Book Recommendations

Episode Q&A

**How did Countly land Intel as one of its first bootstrapped SaaS customers?**
Intel discovered Countly's open-source mobile analytics tool and reached out asking for an enterprise version – before one even existed. Onur and his team scrambled to build it while the customer was already waiting.

**Why did Countly's first SaaS product fail?**
Countly Cloud looked identical to competitors like Mixpanel and Google Analytics. It had no privacy differentiator, hit a revenue ceiling, and couldn't grow beyond a certain MRR. They killed it to refocus on enterprise.

**How did Onur Alp Soner use Hacker News to grow Countly's bootstrapped SaaS?**
Onur wrote a blog post about choosing unfamiliar technologies (Node.js and MongoDB instead of C++) that hit the front page of Hacker News. The attention brought large companies directly to them without any outbound effort.

**What did Onur Alp Soner learn from undercharging Countly's first 10 enterprise customers?**
He learned that enterprise buyers are paying for expertise and strategic consulting, not just software. After those first 10 deals, Countly stopped publishing pricing and instead scoped each deal based on how much hands-on support the customer needed.

**How did Countly's co-founder breakup nearly destroy the bootstrapped SaaS business?**
A misalignment that built over four years finally erupted into an eight-month breakup process. Neither founder fully owned the company during that period, and the visible tension affected the entire team's ability to execute.

**How does Countly Flex differentiate from competitors like Mixpanel and Google Analytics?**
Instead of a shared multi-tenant environment, Flex spins up a dedicated server for each customer in their chosen region. This preserves data ownership and privacy compliance while making enterprise-grade analytics accessible to smaller companies.

**Why did Countly never raise VC funding despite serving Fortune 500 customers?**
Being bootstrapped gave Countly the patience to build properly over 12 years. Onur argues that VC timelines would have forced premature decisions, while bootstrapping let them survive mistakes like the failed first SaaS and the co-founder breakup.

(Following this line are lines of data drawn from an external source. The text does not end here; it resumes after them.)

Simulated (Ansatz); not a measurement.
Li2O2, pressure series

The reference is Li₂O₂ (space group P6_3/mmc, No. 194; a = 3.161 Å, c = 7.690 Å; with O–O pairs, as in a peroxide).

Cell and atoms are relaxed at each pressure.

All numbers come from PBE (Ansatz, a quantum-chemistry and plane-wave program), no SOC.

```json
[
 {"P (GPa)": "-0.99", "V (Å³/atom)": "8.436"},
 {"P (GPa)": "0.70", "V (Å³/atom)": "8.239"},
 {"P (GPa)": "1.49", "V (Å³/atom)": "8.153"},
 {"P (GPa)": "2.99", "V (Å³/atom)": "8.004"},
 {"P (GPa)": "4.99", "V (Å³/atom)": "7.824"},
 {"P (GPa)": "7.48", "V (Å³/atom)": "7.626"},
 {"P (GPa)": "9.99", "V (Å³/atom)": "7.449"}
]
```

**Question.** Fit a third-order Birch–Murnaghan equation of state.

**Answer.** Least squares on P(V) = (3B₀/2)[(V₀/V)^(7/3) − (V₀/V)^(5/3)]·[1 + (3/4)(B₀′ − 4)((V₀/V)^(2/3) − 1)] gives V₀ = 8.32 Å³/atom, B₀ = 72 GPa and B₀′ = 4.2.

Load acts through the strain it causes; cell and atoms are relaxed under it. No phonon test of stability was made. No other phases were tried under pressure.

**What content strategy did Countly use to drive inbound leads for 12 years?**
They focused on thorough product documentation that explained use cases (not just API endpoints), regular blog posts sharing founder lessons, and open-source code that enterprise buyers could evaluate before purchasing.

**How did Onur Alp Soner rebuild Countly after the co-founder split?**
He had hard conversations earlier with remaining team members, set clearer boundaries on product vision, and relaunched the SaaS product (Flex) with a privacy-first dedicated-server model that aligned with the company's core values.